Example: If users upload 1000 files to an S3 dataset with a 300 file limit, up to 300 files will process in parallel, with remaining files queued. The system polls the queue every 3 minutes to trigger processing according to the specified limits.

The ranges for each target location are calculated based on AWS limits and performance tests.

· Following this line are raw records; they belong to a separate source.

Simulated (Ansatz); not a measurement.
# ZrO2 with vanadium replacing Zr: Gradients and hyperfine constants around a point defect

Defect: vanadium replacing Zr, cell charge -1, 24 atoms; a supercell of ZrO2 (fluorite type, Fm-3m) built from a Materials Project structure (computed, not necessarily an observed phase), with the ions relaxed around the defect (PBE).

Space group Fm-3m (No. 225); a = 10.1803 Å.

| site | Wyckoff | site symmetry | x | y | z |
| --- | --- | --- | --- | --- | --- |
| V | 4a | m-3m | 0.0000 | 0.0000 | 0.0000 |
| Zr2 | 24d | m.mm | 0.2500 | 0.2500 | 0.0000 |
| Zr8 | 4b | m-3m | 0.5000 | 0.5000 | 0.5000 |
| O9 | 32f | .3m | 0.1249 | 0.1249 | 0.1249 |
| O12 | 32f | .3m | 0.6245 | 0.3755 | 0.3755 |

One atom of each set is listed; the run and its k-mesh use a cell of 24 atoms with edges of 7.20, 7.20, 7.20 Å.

Users can view counts of recent dataload executions and messages waiting in SQS queues on the Infra Management page.

Updating Limits

Users can update data load limits for all applicable target locations using "Set Limits":

  1. Enter new values in the respective target location fields
  2. Click "Update Limits" to apply changes

Note:

  • Minimum and maximum values are displayed in helper tooltips.
  • If updated limits don't appear immediately after successful update, refresh after a few seconds. This may be due to delays in the AWS SSM (Parameter Store) service.

Service Limits

The Service Limits feature in Amorphic is a tool that helps users view and monitor AWS service usage within the Amorphic deployed AWS account. It allows users to set alarm thresholds and notify users when service usage breaches the set threshold percentages.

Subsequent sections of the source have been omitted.